One morning in January 2002, I received a phone call from my friend Salomea. She knew that I was making efforts to discover the history of the children’s home in Fehrbelliner Strasse 92. Salomea had told Eva Nickel, who works in the Jewish Community of Berlin, about it. This is how I found out that her two sisters, Ruth and Gittel, had also been in the children’s home. I rang Frau Nickel at once and arranged a meeting.

Frau Nickel told me at once, on the telephone, that her two sisters had been deported on one of the last “transports”, the transfers to Auschwitz, and that she herself, not born until after the war, had lived her whole life with the feeling that it was her task to take the place of her two murdered sisters.
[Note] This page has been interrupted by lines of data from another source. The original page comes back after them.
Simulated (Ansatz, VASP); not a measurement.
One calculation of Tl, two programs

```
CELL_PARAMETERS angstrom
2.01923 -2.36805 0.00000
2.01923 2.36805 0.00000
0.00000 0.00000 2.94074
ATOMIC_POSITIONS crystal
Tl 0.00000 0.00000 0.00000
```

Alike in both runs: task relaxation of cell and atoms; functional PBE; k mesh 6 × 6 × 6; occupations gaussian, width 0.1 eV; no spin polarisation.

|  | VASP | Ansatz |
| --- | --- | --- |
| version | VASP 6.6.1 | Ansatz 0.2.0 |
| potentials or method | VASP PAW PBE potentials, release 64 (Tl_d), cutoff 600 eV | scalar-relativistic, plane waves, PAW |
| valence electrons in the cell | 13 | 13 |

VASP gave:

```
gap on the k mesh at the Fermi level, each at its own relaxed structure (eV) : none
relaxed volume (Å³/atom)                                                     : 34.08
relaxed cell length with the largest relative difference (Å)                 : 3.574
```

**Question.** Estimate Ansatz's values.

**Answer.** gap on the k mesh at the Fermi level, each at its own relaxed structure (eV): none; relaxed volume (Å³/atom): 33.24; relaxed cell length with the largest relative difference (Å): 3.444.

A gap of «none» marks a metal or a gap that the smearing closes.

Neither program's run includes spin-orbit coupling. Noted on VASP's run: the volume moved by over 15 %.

At our meeting a few days later, in Christinenstrasse, only five minutes away from the former children’s home, I was received with great openness. I was very pleased about this, because I also heard that talking to me, the daughter of a Nazi, especially in her own flat, would not have been possible a few years previously. We sat in the same room in which two little girls had lived with their mother, 60 years ago. They attended the kindergarten in Fehrbelliner Strasse daily for a year. Even when the home moved into the Manheimer’s old people’s home in the summer of 1942, the children still went there every day. The only playground for the children at that time was the old Jewish cemetery in Schönhauser Allee. They had nowhere else to play. After the “fabrik-aktion” in February 1943, the factory raid when Jews were picked up from their workplaces, the mother went into hiding with her daughters. The children were discovered in their hiding place in Weimar in 1944 and then murdered in Auschwitz, while their mother survived.

The life stories of Eva Nickel’s mother and sisters make it easy for me to understand her reservations about me, as I am not Jewish. We talked a great deal about ourselves, about living with the family history and the heritage which we each feel, in very different ways. We looked at photos together and were aware of the spirit of the past, but also of our present, which bound us together. When I asked Eva Nickel, who was born some years after the end of the war, whether she had written down the story of her mother and sisters, she just said, “No, I don’t feel able to do that, but Regina Scheer has done it.” This is how I heard of the book “Leben mit der Erinnerung. Jüdisches Leben in Prenzlauer Berg” [Living with Memories. Jewish Life in Prenzlauer Berg: author’s translation], where I read the text “Eva’s House.”

In subsequent years, many new documents have been discovered about the children and their life with their so-called “saviour” in Weimar. Beate Kosmala of the Centre for Research on Antisemitism (ZfA) in Berlin has researched some stories in detail, including that of Ruth and Gittel, within the framework of the project “Rettung der Juden im nationalsozialistischen Deutschland” [Saving Jews in Germany under National Socialism], and she discovered further documents in Yad Vashem. In addition, new documents were discovered in the archive of the Jewish Community in Berlin, so Frau Kosmala was able to rewrite the story of the short lives of the two girls. But we are increasingly aware that what really happened becomes less clear, the more we try to find out about the events. Ruth and Gittel are the only kindergarten children whose fate I can trace to its terrible end.

Eva Nickel’s house was returned to her ownership on 2 February 2000, after a legal battle lasting several years. Today she lives in the house which has belonged to her family for over a century.